The final installment of musings about building a large-format 3D printer …
(Continued from yesterday)
Perhaps they saw your blog post?
The old-old (original) high-resistance Kysan motor costs something like $45 and, apart from minor cosmetic differences, looks /exactly/ the same as the old-new low-resistance motor. If you were picking motors and didn’t quite understand why you needed a low-resistance winding, which would you pick? Hence, my insistence on knowing the requirements before plunking down your money.
To be fair, I didn’t understand that problem until the Thing-O-Matic rubbed my nose in it. With all four motors. Vigorously.
So, yeah, I think I had a part in that.
comes back to the same numbers over and over
The new-new leadscrews have something like half the pitch of the old-new and old-old threads; I don’t recall the number offhand. In any event, that gives you twice the number of motor steps per millimeter of motion and roughly twice the lifting force. This is pretty much all good, even though it may reduce the maximum Z axis speed (depends on your settings & suchlike).
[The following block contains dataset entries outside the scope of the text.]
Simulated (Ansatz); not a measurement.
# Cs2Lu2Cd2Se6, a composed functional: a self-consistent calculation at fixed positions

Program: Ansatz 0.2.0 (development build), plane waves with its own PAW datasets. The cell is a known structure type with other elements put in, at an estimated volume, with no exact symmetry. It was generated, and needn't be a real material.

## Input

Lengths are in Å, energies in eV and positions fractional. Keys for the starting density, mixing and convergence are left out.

When it moves upward by, say, 5 mm and downward by 5 mm, you’re measuring position repeatability. That level of repeatability is pretty much a given (for the M2, anyhow), but it doesn’t involve stiction & suchlike.
Can you move the platform up by 0.01 mm, then down by 0.01 mm, and measure 0.01 mm change after each motion?
Do larger increments track equally well in both directions?
Move upward a few millimeters, then step downward by 0.01 mm per step. Does the measurement increase by 0.01 mm after each step?
Repeat that by moving downward, then upward in 0.01 mm increments.
If the platform moves without backlash & stiction in both directions with those increments, it’s a definite improvement.
I wish I knew more
everything you learned is burned into your head forever
The way to learn more is exactly what you’re doing.
Two things I learned a long time ago:
1. Whenever you have two numbers, divide them and ask whether the ratio makes sense.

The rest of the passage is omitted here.